Layout and Grid Development:
Working from the sketches drawn up, I began digitising layouts.
The supplement has been set to a unique size, allowing for it to fit into any magazine/newspaper whilst not over crowding or being a 'loose article'.
Format: 150mm W x 21cm H
Initially I worked with the layout using placeholder text and image boxes. I used an initial grid of 15 x 11, allowing for consistent squares allowing for any grid structure within it to be used. The outside edge however has a 2 column/row margin allowing for the text and imagery to be clear, concise and in-line with the tone and context of the supplement. I found using this as an initial guide allowed for the grid structure to develop naturally, with the information being contained in one place.

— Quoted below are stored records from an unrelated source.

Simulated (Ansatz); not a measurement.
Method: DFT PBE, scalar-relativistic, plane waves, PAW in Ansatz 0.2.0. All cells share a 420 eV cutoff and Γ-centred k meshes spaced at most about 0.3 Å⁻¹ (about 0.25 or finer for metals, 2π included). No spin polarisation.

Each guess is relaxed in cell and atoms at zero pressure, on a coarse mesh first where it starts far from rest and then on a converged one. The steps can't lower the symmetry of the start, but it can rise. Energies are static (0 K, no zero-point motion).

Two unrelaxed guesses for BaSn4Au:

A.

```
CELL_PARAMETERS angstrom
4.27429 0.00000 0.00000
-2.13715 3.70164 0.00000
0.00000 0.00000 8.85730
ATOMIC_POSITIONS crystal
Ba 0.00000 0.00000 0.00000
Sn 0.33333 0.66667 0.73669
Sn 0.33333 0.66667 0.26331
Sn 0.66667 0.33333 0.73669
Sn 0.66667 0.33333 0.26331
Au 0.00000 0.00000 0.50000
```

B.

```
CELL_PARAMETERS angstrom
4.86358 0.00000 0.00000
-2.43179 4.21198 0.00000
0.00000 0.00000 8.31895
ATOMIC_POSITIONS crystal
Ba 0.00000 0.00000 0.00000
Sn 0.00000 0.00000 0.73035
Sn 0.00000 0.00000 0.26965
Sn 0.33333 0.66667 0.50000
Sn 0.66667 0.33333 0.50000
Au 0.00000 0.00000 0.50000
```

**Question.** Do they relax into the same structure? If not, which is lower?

Above: As previously noted, I left a 2 column/row margin, which was then marked off accordingly on the grid allowing for an easier digital working space. This also allowed for the body copy and photography to placed accordingly. This was then ran out across the pages, allowing for a consistent, yet different layout to be created for different spreads and articles depending on content.
At this stage I also began adding in placeholder text to allow for a clearer visual sense of what I was working with. Then I began placing image boxes, allowing for the layout to come together.
Whilst being on placement and working with editorial briefs, I have become much more comfortable with typefaces, combining them and manipulating them, as well as understanding the way the eye reads the page, allowing for appropriate placement of headlines, sub-headers, imagery and body copy. As the reader always starts at the right hand side of the page, this is where the main headline, or information should be, i.e. sub-header, directing the reader to the topic straight away, followed by the title (slightly to the left), then the main body copy (bottom of the page). This rule/structure has been applied as often as possible throughout the development of the layouts.
In regards to type setting, I wanted to portray all the information in a broken down manner, allowing for easy reading and an exciting visual layout. By combining typefaces, point sizes and extra detailing, as shown below, a luxury, up-market, yet clean and smart layout has been developed, showing influence from elements highlighted in both research and the drawn layout scamps.
The top-left of each page highlights the chapter/article. This is placed on the left as the right hand side is the main focus and should only be the main headline/information. This allows for easy reading and clear structure throughout.
Above: Headline using 1 font and 2 different point sizes. Looks smart, classic, simple and luxury in regards to final execution.
Above: Combining luxury type with young, trendy and chic type allows for this header to work well using 2 fonts. This also breaks up the fonts used throughout the supplement, whilst being structured and consistent in aesthetics.
Above: Overlaid type with colour for contrast and depth.
Above: The contents page remains consistent with elements taken from the main pages of the supplement, whilst using the same fonts, layout and visual style. This page should be simple to navigate around and understand, avoiding excessive imagery or type.
Above: Type taken from the front cover - overlaid type/image with 2 fonts forming the lifestyle and culture logo (this needs slight adjustment in regards to kerning and position of the ampersand).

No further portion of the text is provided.